As offshore fields become more densely occupied with energy infrastructure, it has become necessary to more closely examine the risks and associated consequences of deepwater operations that were previously deemed acceptable. As moored MODU (Mobile Offshore Drilling Unit) risk assessments have evolved, the utilization of DP (Dynamically Positioned) vessels is often perceived to be a "safer" alternative. However, when examining historical statistics for sudden hurricanes with respect to DP vessel T-time, drive offs, and drift offs in a modern drilling scenario, the idea of DP operations being lower risk alternatives is often far from true. This paper will utilize statistical information for failure probabilities and associated consequences for a conventional DP drilling operation in comparison to a DP drilling operation utilizing a passive contingency mooring system. Although the main driver for DP contingency mooring systems should be risk mitigation, considerable savings may be seen by operators through less DP thruster use, reducing fuel costs. A properly designed contingency mooring system could be used to keep station under normal operating conditions, allowing considerable cost savings until larger storms arrive at the drilling location.
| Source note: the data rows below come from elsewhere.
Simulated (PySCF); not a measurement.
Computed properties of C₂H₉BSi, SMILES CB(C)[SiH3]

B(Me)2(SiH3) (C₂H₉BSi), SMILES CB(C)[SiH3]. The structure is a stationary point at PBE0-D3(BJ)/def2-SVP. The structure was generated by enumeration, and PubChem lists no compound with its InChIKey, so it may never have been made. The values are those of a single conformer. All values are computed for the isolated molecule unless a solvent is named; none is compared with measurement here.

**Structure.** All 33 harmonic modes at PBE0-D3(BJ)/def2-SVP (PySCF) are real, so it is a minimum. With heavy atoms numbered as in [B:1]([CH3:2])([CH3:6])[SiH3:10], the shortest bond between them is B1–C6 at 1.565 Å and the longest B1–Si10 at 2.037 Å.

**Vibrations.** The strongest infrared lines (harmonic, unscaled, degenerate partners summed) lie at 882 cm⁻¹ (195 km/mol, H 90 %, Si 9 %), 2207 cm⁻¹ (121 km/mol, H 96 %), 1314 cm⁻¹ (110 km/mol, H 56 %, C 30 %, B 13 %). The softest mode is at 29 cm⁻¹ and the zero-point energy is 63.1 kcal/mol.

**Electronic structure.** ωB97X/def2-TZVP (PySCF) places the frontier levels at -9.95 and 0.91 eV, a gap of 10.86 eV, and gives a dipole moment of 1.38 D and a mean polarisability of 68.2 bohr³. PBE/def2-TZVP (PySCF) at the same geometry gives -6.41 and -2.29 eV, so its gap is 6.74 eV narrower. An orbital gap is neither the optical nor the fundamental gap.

The principle function of a contingency mooring system for DP vessels is to mitigate the risks associated with operating events, not extreme weather events, such as hurricanes. Given that purpose, a reliable emergency quick release is discussed within this paper as an integral part of the contingency mooring system. A detailed risk assessment and cost comparison, in conjunction with mooring and hydrodynamic analyses of a proposed hybrid DP and contingency mooring system, will be presented in this paper.